/ 17 October 2008

Booked for pleasure

The Man Booker Prize did not exist in 1968, when envious glances were thrown across the English Channel at France’s Prix Goncourt. A mere 18 years later, French newspaper Le Figaro was calling the Goncourt the “French Booker”: a remarkable turnaround.

Reversals — and amplifications — of fortune are a Booker characteristic. Take the case of 1982 winner Thomas Keneally, whose Schindler’s Ark was the subject of intense debate about eligibility, with dissenters claiming it was non-fiction rather than fiction. Regardless of the controversy, or possibly stoked by it, the book’s sales ran into the millions.
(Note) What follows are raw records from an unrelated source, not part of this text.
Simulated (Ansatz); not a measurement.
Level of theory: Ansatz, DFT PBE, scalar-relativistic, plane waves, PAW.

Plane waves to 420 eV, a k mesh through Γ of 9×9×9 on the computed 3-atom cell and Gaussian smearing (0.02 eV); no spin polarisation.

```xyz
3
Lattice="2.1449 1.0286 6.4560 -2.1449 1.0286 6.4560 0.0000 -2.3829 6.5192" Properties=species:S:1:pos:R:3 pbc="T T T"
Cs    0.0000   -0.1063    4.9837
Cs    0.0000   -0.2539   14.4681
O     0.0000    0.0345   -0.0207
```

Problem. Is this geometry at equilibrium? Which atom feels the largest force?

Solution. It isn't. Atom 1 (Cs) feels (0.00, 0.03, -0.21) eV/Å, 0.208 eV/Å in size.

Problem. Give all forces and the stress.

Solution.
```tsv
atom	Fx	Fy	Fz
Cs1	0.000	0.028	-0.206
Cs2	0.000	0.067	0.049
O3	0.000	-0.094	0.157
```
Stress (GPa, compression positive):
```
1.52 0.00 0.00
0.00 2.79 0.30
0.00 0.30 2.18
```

Booker winners who are purveyors of literary fiction have seen their previously modest sales soar to unthinkable heights. Anne Enright, winner last year, has sold more than 200 000 copies of The Gathering in Britain alone. Such an outcome is a prospect for this year’s winner, who will be announced on October 14 when the Man Booker Prize effectively turns 40.

To mark that, it is apt perhaps that the 2008 edition comes with its own brand of disputation. When the chair of the Man Booker judges, former Tory MP Michael Portillo, announced the shortlist of six (see box below), he declared: “We have brought you fun.”

The panel described the novels as “page-turning” and “readable”, which brought to mind the converse position, adopted by 2005 winner John Banville, whose acceptance speech included forthright swipes at previous winners that could be construed as non-literary works. Banville said it was a relief that “a work of art” had won the Booker — an unveiled reference to The Life of Pi, which took the award in 2002.

Being “page-turners” is a “by-product of this year’s list,” says Ion Trewin, literary director of the Man Booker Prize. He says the novels are “incidentally very readable” but that, of course, they were not judged “for their readability quotient”.

After all, “most writers write to be read”, says Trewin. The list “has high quality, but the books are not ‘tough reads’,” he notes, adding piquantly that “fiction is not judged by the difficulty of the read”.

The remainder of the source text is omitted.